Do you know where you will be 30 years down the line? That murky gap in time is cavernous, nearly imperceptible to visible comprehension – unless you manage to consult a perceptive fortune teller. Hell, three decades is longer than a lived lifetime for some of us fresh-faced Zoomers.
Rock and metal reunions after long periods of absence are not uncommon these days, ranging from indie cult favorites like Duster to sludge legends such as Acid Bath. Years of accumulated experience injected into a once-finished group, however, does not always result in a continuity of quality; it is even easier to tepidly replay the hits and avoid new material altogether.

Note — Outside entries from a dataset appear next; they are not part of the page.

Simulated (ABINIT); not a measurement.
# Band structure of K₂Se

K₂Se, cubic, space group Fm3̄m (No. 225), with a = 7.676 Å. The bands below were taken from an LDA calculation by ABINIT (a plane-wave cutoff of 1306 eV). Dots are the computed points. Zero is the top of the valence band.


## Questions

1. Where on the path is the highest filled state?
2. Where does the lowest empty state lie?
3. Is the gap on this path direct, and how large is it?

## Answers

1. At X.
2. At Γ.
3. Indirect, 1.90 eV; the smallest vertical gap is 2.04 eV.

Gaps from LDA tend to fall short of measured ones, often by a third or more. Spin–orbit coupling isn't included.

After releasing their first (and, previously, only) album in 1995, metalcore pioneers Deadguy have recently assembled again for Near-Death Travel Services. The project picks up precisely where Fixation On A Co-Worker left off, an impressive feat which mostly surmounts the tempered expectations one should bring to any getting-the-band-back-together amalgamation.
Fixation On A Co-Worker, for all of its math-y digressions, is insistent enough to make its structures feel familiar; technical, but never to a detriment, inspiring successors like Converge and Botch. On Near-Death Travel Services, Deadguy strike the same balance, stuffing it with bludgeoning breakdowns and corrosive guitar playing. “Knife Sharpener”, for instance, is calculated without becoming overly complex in its articulation. While the LP’s production adds a dash of updated refinement – making for a record that is slightly less caustic than its noise rock-informed predecessor –Deadguy’s stylistic hallmarks are performed recognizably in the present nonetheless.
“Kill Fee” jumps straight into action with Tim Singer’s roaring vocals. His voice, rather than sounding aged, retains its declarative penchant for hardcore. The piercing lyrics (largely first-person, replete with rhetorical questions) are confrontational across the album when audible, belting “What’s so funny?” beneath blast beats. Although their precise meaning is occasionally murky and interpretable, Deadguy intersplice some of their straightforward beliefs: “We dare to believe / That empathy is more than a nice idea,” they rage on the aforementioned track; “War with Strangers” features an incessant manifesto to the tune of “No more gods, no more countries / No more lines in the sand / No more blood, no more blood / No more blood on our hands,” a recognizable yet timely message.
Across the album, the band momentarily let up and make room for sinister spoken word sections. “New Best Friend” utilizes its simmering guitar riffs like a warning siren, preceding the churning, apocalyptic reentrance of the full band. Eerie, atmospheric tension found on “The Long Search for Perfect Timing” likewise bridges the song’s conclusion. Beyond their chops showing little wear and tear, the bass playing is rejuvenated on select moments like the rotund rattling of back-end numbers “The Alarmist” and “Wax Princess”.
Near-Death Travel Services, then, is hardly a career pivot in its front-to-back experience. Its inner contents, however, include enough subtle shifts to feel fresh. For a comeback that revisits where their legend once ended, Deadguy hardly seemed to slow down in between.